Wednesday, July 25, 2007

Onions Awarded, Ammonia Protested, Public Art Celebrated, Reader Sold - A Wednesday Miscellany

DuPage Theater demolition bottoms out Preservation Onions - Enough about recognizing preservation excellence - what about honoring the stinkers? That was the premise behind a recent Landmarks Illinois program where the 100 people in attendance were asked to choose "the stinkiest onion of the bunch", the lowest point in architectural preservation this past year. They picked the March approval for bulldozing the DuPage, one of only two structures in the suburb listed on the National Register. My own choice wasn't even on the list of the nominees: the Commission on Chicago Landmarks vote to demolish an official landmark, the Farwell Building and paste its facades on a completely new building, a precedent that threatens to turn much of Chicago's architectural heritage into a cross between Disneyland and a Potemkin village.

The Save Our Lake Initiative is a petition drive to stop British Petroleum from upping the volume of pollutants it dumps into Lake Michigan from its Whiting, Indiana refinery. The Grant Park Conservancy is pitching in by offering a copy of the petition on its website, in Adobe Acrobat format. The signatures are due by this Friday, at 3 P.M., to be turned in at the Daley Bicentennial Fieldhouse, 337 East Randolph.

Goodbye Roosevelt Collection, Hello, Public Art - Friends of Downtown has changed its July program, to be offered this Thursday at 12:15 in the Millennium Room of the Chicago Cultural Center. Nathan Mason, curator of special projects for the Chicago Department of Cultural Affairs, will lecture on the wealth of public art in downtown Chicago.

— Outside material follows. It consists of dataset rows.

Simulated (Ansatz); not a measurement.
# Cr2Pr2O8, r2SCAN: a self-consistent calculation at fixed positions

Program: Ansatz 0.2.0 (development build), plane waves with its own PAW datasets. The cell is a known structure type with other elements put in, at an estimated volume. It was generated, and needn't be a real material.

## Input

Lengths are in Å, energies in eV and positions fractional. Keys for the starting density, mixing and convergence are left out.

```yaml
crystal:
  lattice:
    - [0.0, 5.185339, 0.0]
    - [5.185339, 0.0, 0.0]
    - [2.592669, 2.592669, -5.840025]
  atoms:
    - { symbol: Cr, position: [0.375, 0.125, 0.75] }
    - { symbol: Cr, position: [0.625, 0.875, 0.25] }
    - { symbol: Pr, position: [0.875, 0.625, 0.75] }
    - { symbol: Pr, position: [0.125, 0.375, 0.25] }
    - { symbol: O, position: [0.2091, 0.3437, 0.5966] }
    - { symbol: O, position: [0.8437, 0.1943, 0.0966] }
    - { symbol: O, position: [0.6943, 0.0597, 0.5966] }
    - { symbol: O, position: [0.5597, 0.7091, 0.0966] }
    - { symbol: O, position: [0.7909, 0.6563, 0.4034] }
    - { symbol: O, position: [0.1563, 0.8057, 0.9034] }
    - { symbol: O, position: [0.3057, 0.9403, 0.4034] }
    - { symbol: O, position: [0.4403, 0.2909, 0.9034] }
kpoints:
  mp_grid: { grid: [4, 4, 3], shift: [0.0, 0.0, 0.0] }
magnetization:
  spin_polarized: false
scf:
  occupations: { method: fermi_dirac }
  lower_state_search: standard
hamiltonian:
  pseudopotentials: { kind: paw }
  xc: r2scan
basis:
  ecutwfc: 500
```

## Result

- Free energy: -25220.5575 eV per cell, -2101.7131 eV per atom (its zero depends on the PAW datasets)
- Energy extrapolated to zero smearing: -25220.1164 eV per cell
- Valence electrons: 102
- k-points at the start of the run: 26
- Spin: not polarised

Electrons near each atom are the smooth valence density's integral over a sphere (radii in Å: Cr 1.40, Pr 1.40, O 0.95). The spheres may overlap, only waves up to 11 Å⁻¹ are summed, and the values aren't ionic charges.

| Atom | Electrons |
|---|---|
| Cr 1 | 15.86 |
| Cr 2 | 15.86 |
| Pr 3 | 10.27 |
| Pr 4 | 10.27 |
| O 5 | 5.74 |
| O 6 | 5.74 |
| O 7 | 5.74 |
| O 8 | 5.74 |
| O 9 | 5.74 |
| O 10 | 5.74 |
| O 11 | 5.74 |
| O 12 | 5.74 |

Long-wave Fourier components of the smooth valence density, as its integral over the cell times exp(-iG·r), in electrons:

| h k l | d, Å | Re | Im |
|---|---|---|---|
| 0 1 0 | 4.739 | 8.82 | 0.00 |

Chicago Reader Sold - word came this afternoon that the Chicago Reader, which carries the blame for making my career writing on architecture possible, has been sold to Creative Loafing, Inc., which publishes alternative weeklies under that name in Atlanta, Charlotte, Tampa Bay and Sarasota. The Tampa-based company made Richard Roth, who founded the Reader in 1971, an offer too lucrative to refuse, and while no one can blame Roth for deciding, after 36 years, that it was a good time to move on - in today's web-based world, it's not going to get any easier - it's still a very sad day for Chicago. Staffers (I'm only a grateful occasional freelancer) will get more information about the paper's future direction tomorrow, but a certain amount of economies engineered through national consolidation would appear to be inevitable.

On a parallel note, even as the food court in its former Marshall Fields flagship on State Street was shut down for health code violations, Macy's announced it's closing its Lake Forest store in the Howard Van Doren Shaw designed Market Square.